| The View From A Distance: Bad Eggs, Bad Omelettes |
I’ve had to drop Lewis because of off-the-field indiscipline. I’m not going to go into it and it’s not just Lewis, there are a couple of players we must demand more of regarding their lifestyle.
- Billy Davies, 14/03/09
And so it all becomes clear. We don’t need a new set of full-backs, another striker or even a Premiership goalkeeper. We need Jamie Oliver on the catering staff.
Too often has Lewis McGugan’s father pushed Big Macs through the City Ground gates. Too often has the precociously talented, but increasingly rotund, midfield maestro gorged his gluttonous face on the delicious combination of 11 herbs and spices lovingly fused by Colonel Sanders during the last global recession. Steak bakes, 12 inch Subs, Domino’s Meat Feasts, Peri–Peri Nando’s, Pukka Pies…the mind boggles at the vast array of culinary muck he must have shovelled down his swollen neck, in order to have been deemed so horrendously unprepared to assist in Saturday’s atrocity.
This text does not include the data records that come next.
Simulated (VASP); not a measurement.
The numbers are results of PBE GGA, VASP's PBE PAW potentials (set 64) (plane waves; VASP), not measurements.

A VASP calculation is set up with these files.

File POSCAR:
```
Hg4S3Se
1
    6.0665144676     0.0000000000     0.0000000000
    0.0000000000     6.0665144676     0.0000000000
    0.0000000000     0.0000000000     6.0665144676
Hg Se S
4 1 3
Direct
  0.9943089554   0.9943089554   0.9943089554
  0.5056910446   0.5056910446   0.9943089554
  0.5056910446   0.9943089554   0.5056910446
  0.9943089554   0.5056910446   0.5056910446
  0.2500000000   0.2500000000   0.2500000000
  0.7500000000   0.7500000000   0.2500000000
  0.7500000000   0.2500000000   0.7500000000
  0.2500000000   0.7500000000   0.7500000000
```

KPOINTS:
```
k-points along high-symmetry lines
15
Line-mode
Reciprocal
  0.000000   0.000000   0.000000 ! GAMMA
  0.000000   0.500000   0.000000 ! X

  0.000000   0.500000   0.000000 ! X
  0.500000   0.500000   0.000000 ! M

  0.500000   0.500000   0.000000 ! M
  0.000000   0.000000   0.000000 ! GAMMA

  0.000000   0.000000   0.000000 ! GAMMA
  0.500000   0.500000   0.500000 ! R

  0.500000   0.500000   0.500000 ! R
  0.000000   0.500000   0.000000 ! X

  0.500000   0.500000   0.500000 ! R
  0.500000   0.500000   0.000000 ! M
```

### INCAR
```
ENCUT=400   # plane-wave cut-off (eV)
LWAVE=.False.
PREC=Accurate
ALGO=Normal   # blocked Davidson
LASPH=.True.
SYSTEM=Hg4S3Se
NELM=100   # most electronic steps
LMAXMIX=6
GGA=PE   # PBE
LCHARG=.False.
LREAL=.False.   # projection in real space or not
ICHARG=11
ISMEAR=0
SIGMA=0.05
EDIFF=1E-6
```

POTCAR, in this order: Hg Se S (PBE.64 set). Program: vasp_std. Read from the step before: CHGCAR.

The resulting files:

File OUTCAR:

Although, on closer inspection, it would seem to be the case that Lewis was a victim of circumstance, playing as he does, in the one position that presents Billy Davies with a genuine selection dilemma: “Unfortunately, there are one or two who have to be with the squad at the moment because of our situation but we’d like to send them away to let them understand what’s required.”
Translated, that essentially means that Luke Chambers could bulk up to the size of a particularly corpulent WWE wrestler and he would still get a game on account of the fact that he is the best right back currently employed by the club. Of course he’s not even a right back, and even if he were, he wouldn’t be the best, but the truth implied is that we have fatties all over the field and McGugan is the only player with a sufficiently slender understudy.
But could it possibly be mere coincidence that the sharp decline in metabolic function amongst the playing staff has come in the wake of Kris Commons’ departure?
Since his defection to the Mutton, it can only be assumed that food in the club canteen has been plentiful once more. Where once the buffet was (presumably) a barren mass of brown rice and wilting lettuce, the stainless steel hot trays looted of their pasta and hot meats by the tubby blond numpty, it’s not unreasonable to conclude that a whole world of exotic comestibles has opened up to those who survived the Commons inspired “era of starvation.”
Images of post-war children, so overcome with excitement at the re-introduction of the banana to British society that they dispensed with the tedious rigmarole of actually peeling the b****y thing, spring to mind; their mouths full of bitter skin, but happy nonetheless. Perhaps Lewis had simply never seen a pasta salad before, and was unaware that three helpings of the rich mayonnaise covered treat might lead to a swelling of the midriff. Surely what little food survived Commons’ multiple-helpings display of dining avarice was wrapped tightly and discreetly in a napkin and smuggled off club premises in case he got peckish on his return home, leaving the rest of the squad fighting bitterly over the remaining half-tub of hummus and Ryvita.
This may seem fanciful, but the same concerns became apparent in the aftermath of Gary Megson’s appointment to the City Ground hot seat. Within weeks of Joe Kinnear’s departure, Andy Reid had also left the club. The sudden proliferation of food on club premises was such that even a young Commons was unable to prevent a sharp decline in overall fitness amongst the squad. Indeed, the new influx of unfamiliar cuisine had such a devastating effect on John Thompson’s digestive tract that he was left with no option but to defecate in the middle of the dance floor whilst socialising in a Lace Market wine bar. Rarely have the regrettable consequences of food abundance been so eloquently demonstrated.
And so, it seems apparent that, far from punishing Lewis McGugan for the excesses of his appetite, we must encourage him; harness his hunger for the collective good of the team. To paraphrase Marie Antoinette: “Let him eat Greggs. And Pizza Hut buffet.” I, for one, fear for the future, should we fail to indulge him.
If he eats Garath McCleary’s white meats then perhaps we will see some end product. If he steals from Paul Smith’s plate, then perhaps our erstwhile number 1 will have the strength and inclination to pluck speculative Robbie Blake floaters (not that kind, Thommo) out of the sky, as opposed to idly watching them sail over his head and into the net. If he eats Perchy’s Nando’s perhaps our club captain will disappear completely, free to evince his dazzling portfolio of sideways passes away from the critical eyes of ignorant football fans.
Whatever it takes, we must do, for after Saturday’s abomination, League 1 beckons once again.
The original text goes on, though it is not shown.